Whatever we may think of the re-formed Labour party and of Jeremy Corbyn, its newly elect leader, his meteoric rise from relative obscurity to totemic political significance, is the single most hope-filled event to have occurred in British politics in decades. He will, of course, disappoint, not so much because many of his dreams are unrealisable at the present moment, given the global conflagration which this nation is caught up in, but because he will have great difficulty persuading his own party to grasp the hope he is offering.

The Blairites will have to forgo infighting. They will also have to resist engaging in the kind of pragmatic and publicly pugilistic politics which have made so many people, especially the young, cynical about the whole political process. Corbyn himself will have to guard against old allies, now receiving the reward which they have perhaps been promised, from persuading him to slip back into the seductive ways of ‘old labour’, a utopia which never really existed, even for those whose lives it was supposed to transform.

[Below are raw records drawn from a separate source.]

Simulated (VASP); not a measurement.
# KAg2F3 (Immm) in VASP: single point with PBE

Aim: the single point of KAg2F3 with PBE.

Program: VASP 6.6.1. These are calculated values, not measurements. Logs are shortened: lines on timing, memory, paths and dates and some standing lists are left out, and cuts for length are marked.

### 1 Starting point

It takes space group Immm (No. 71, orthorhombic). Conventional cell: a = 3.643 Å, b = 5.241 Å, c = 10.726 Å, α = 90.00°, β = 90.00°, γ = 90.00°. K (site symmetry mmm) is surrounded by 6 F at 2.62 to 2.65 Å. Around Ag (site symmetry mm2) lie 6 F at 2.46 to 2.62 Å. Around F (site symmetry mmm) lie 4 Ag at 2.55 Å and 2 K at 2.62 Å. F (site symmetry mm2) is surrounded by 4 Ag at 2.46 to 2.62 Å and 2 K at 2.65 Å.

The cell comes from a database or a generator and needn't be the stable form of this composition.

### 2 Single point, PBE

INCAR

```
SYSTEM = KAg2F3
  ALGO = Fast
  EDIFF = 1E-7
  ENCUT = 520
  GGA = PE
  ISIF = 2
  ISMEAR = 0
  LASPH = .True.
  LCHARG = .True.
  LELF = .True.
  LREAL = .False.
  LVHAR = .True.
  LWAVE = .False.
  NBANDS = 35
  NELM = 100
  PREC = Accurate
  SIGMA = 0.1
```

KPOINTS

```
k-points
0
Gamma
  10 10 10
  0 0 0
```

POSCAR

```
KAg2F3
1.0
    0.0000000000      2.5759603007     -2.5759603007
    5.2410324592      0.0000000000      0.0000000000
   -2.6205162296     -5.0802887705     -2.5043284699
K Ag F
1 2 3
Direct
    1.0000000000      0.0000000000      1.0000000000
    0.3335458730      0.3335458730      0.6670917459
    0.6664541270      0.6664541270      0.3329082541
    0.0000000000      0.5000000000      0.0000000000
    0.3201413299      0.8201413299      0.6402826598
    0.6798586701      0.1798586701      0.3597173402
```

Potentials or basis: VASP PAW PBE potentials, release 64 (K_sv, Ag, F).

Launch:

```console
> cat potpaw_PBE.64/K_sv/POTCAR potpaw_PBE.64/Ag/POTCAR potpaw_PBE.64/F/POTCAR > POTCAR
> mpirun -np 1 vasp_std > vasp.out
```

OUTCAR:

What then is the hope he is offering? I think it is a new and fresh vision of politics itself, but also a vision which is deeply grounded in what Jesus would have described as the Kingdom of Heaven. The politics of the Kingdom, like all politics, are worked out in the shaping of economic policies. There are some Christians who will blanche at this idea. Corbyn’s proposed policies are perhaps a little too compatible with the Gospel, a little too truthful for comfort. They also sound like the kind of Christian Marxism which has been put forward in the past by such as Thomas J. Hagerty and Ernst Block in the nineteenth and early twentieth century, (to name only two), as well as those of Oscar Romero and others who even today are held in US prisons for their Kingdom orientated political convictions. The Chinese government is not the only one to feel threatened by the kind of truths exposed in the art of Ai Wei Wei.

Other Christians will be wary of a return to the kind of socialism which stifles economic creativity and the passing on of earned assets to one’s children. They would fear the consequences of the kind of heavy handed secularism, and the atheism which is often automatically associated with it, which denies our basic humanity and destroys the life of the spirit.

Jeremy Corbyn ought to be able to speak into these fears. With his natural grace, measured responses to questions both friendly and hostile, and with his steadiness of purpose, he could be a Christ figure for the nation, irrespective of his own religious convictions, or lack of them. But he cannot be this alone, because hope is something that has to be continually replenished from outside, as well as from within. For Christians, it comes with the grace of knowing and being known by God, so that they can become ‘God-sent’ people in whatever circumstances they find themselves. They become bearers of hope – and not simply celebrities, and this is particularly important in the context of politics.

If Jeremy Corbyn is called to be a Christ figure to the nation, he will need the faith and the spiritual energy generated by those who will pray for him. An Eritrean refugee was asked not long ago why he wanted to go to the UK. He replied “because it is Great Britain”. The prayer we need right now does not need to involve words, or any kind of  mindset or formal liturgical setting. It needs to be the embodiment of the hope, directed at God, that Jeremy Corbyn will one day make this nation great again.

Monday 7 September 2015

Prophetic management for the Church in Wales

The Business Directory defines best management practice as follows: ‘Methods or techniques found to be the most effective and practical means in achieving an objective while making the optimum use of the firm’s resources’.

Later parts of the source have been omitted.